Israeli Prime Minister Benjamin Netanyahu on Thursday said that while his government is ready to go to great lengths to make peace with the Palestinians and other Arab neighbors, he and his ministers won't be fooled and won't be "suckers."
Speaking at a pre-Rosh Hashanah event for Likud activists at the Tel Aviv Fairgrounds, Netanyahu's remarks were in response to concerns that his acquiescence to Western demands for a settlement freeze marks the end of the Zionist vision in the biblical lands of Judea and Samaria, even if the Arabs do not reciprocate.
Netanyahu said he will not allow international pressure to halt the normal flow of life in Jewish communities in Judea and Samaria, and that regardless of what future concessions he may make, he will never allow those areas to become a Hamas stronghold as Gaza did following the Israeli withdrawal there.

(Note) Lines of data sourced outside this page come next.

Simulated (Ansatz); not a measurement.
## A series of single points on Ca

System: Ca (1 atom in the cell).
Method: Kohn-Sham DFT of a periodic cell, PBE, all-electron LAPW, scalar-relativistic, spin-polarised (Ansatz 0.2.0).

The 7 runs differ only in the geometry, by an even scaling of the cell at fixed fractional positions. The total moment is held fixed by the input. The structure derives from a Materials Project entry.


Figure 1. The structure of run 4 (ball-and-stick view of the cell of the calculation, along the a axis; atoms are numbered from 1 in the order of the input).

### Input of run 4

Netanyahu's speech came just a day after US State Department Spokesman Ian Kelly said Israel should stop building new homes for Jews on the eastern side of Jerusalem, as well as in the rest of Judea and Samaria.
UN Secretary-General Ban Ki-moon also saw Netanyahu's new willingness to implement a temporary settlement freeze as an opportunity to up the ante, and declared that all Jewish homes in Judea and Samaria are illegal, according to his interpretation of international law.
In fact, it was international law, in the form of the San Remo Resolution passed in 1920 by the League of Nations, precursor to the UN, that legalized "close Jewish settlement" in the region that today encompasses Israel, Gaza, the West Bank and Jordan.